Is your company really customer-centric?
by WizVille on 10 December 2016 , updated on 17 June 2021
Despite the expected increase in customer experience budgets for 2016, a gap remains over the way companies perceive the experience they offer, and the way customers themselves view it. In fact, over 80% of brands now believe they offer an “above-average” experience to their customers. Only 8% of their customers agree.
Yet, according to a study by Forrester, customer experience leaders saw their performance improve by an average 43% whereas less experience-oriented businesses saw their’s drop by 33.9%.
Is your company overestimating its efforts? To find out, here are 5 fundamental practices in terms of customer experience which are systematically implemented by the best-performing companies.
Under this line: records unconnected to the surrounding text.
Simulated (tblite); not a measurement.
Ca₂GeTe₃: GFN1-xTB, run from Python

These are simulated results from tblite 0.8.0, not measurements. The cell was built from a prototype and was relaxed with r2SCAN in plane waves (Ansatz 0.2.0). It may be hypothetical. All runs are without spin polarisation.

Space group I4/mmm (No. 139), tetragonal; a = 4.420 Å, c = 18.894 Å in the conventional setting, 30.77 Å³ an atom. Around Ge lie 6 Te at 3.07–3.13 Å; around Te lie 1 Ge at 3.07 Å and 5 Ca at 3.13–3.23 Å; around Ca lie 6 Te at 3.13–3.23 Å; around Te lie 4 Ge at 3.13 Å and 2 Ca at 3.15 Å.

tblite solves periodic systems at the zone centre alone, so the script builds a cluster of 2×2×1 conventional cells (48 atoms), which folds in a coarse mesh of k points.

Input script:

1. Appoint a customer experience manager
More and more Customer Success Managers, Customer Experience Officer and Customer Happiness Managers are emerging in customer-centric companies. Their mission: to develop the company’s relationship with customers and increase customer loyalty by ensuring they are satisfied at all times. In practical terms, this means recruiting a person in charge of assessing current practices, identifying gaps and customer needs, choosing and setting up specific KPIs and monitoring them on a daily basis.
2. Facilitate contact and answer swiftly
Its no longer enough to grant easy access to contact information (email, phone number, chat, social media) on your website. You must also guarantee a quick answer – if possible immediately – but in any case without exceeding one business day for the most urgent matters. It should be pointed out that 33% of customers would recommend a company which offers quick but unhelpful replies, when only 17% would recommend a company which offers slow but effective answers.
The most innovative companies systematically invite customers to contact them after purchase to share their comments via customer satisfaction surveys. Real-time alerts inform them of negative reviews and complaints and give them the opportunity to get in touch with unhappy customers immediately : a great way of retaining customers but also avoiding bad online reviews!
3. Know and segment your customers
Even for a “customer-centric” company, all customers do not have the same value. Getting to know them better helps you deploy resources there where they will have the biggest impact by focusing efforts on high-value customers. And in a world where 73% of e-commerce managers have not yet set up any type of segmentation, this is the perfect opportunity to positively stand out and truly make your most loyal customers feel valued.
4. Communicate on your “customer-centricity”
Its not just about telling the world your customers are your top priority, you also need to communicate on this new policy internally. With a clear, written and largely distributed customer satisfaction policy, your employees will be more inclined to go one step further to make your customers happy.
Business leaders are increasingly willing to take charge of customer service from time to time, even if only a few hours each week. Not only does this helps them better understand their customers’ perspective, but it also helps build confidence within the customer service team in taking initiatives when dealing with customers.
5. Setting up customer satisfaction based bonuses
Each and every employee who joins a customer-centric company must accept the importance placed on customer satisfaction and understand that everyone has a role to play. To achieve this, what better way than to set up customer satisfaction bonuses? Customer satisfaction surveys sent out after each purchase make it easy to assess customer satisfaction over time.